Reducing Calldata Size with Optional/Default Function Parameters

Hi! Hoping this is the right venue for this topic, please let me know if not.

I’d like to discuss the possibility of native support for optional and/or default parameters on public functions in Solidity. After a bit of searching, I couldn’t find a discussion of this issue in the forum, so here goes.

Consider the following function:

function foo(uint256 bar? = 10) public {
  ...
};

The optional bar parameter indicates that the compiler should generate every other function in the matrix of all possible signatures for this function, i.e.

function foo() external;

This generated function would simply call the “parent” function with the specified default value. If no default value was specified, the global default value for the type would be used. Attempts to override the implementation for this generated function would probably have to be a compiler error?

The motivation behind this proposal is to make it as easy as possible for developers to minimize the use of unnecessary calldata. This is particularly relevant in the context of EVM-/Solidity-compatible L2s, where calldata costs represent the lion’s share of transaction costs.

This proposal obviously begs the question “why not simply write the overloaded function yourself?” While of course possible, this can significantly bloat contracts, especially as the number of parameter permutations increases, and introduces the possibility of errors.

I’m sure there are things I haven’t thought of here, happy to discuss!

Yes, this is a good place for this discussion. We already have a feature request for this (Optional function parameters #232) but the forum is a good place to brainstorm ideas and gauge interest before submitting a more concrete proposal for a new feature.

This specific solution was already proposed in one of the comments in that issue. Some of the problems raised there:

  • Default values other than zero will not work for calldata parameters. This is because the contract cannot write to calldata so it cannot insert the default when calling a function. It can only forward a value that’s already in calldata.
  • It won’t work with constructors. There can only be one constructor.

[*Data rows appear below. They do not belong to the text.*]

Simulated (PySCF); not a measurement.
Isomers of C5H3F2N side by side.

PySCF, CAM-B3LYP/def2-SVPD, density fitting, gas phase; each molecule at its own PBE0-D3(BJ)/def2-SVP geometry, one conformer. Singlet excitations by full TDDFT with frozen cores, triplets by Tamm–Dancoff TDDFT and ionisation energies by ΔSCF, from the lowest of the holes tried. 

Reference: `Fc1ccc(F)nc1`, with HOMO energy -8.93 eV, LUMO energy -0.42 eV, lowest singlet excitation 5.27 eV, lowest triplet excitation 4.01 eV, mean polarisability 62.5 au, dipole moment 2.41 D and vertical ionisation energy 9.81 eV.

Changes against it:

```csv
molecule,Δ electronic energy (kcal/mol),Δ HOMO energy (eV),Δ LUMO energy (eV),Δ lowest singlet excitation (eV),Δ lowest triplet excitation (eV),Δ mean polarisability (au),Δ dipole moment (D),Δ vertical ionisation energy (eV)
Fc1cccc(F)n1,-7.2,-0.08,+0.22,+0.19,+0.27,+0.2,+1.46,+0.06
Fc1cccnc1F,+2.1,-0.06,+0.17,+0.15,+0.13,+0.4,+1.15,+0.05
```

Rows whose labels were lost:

Also one of this things to consider is that while overhead of this might not be all that large (it would add one external function stubs for each optional parameter), it still adds code that cannot be removed by the optimizer and it might make it easier to hit the contract size limit even if you do not care about the deployment cost.

An alternative proposal that comes to my mind would be to keep generating just one function but include the default values in the ABI JSON to let the off-chain caller insert them if they’re not specified by the user. The compiler could do the same when the function is called by a contract on chain. You’d only have to worry about them when making a low-level call.

Your point about lowering calldata cost is an interesting one though. Having clients insert the value does not solve that. The choice between one or the other solution seems more like a trade-off, depending on whether you care more about code size or calldata size so maybe we really need both.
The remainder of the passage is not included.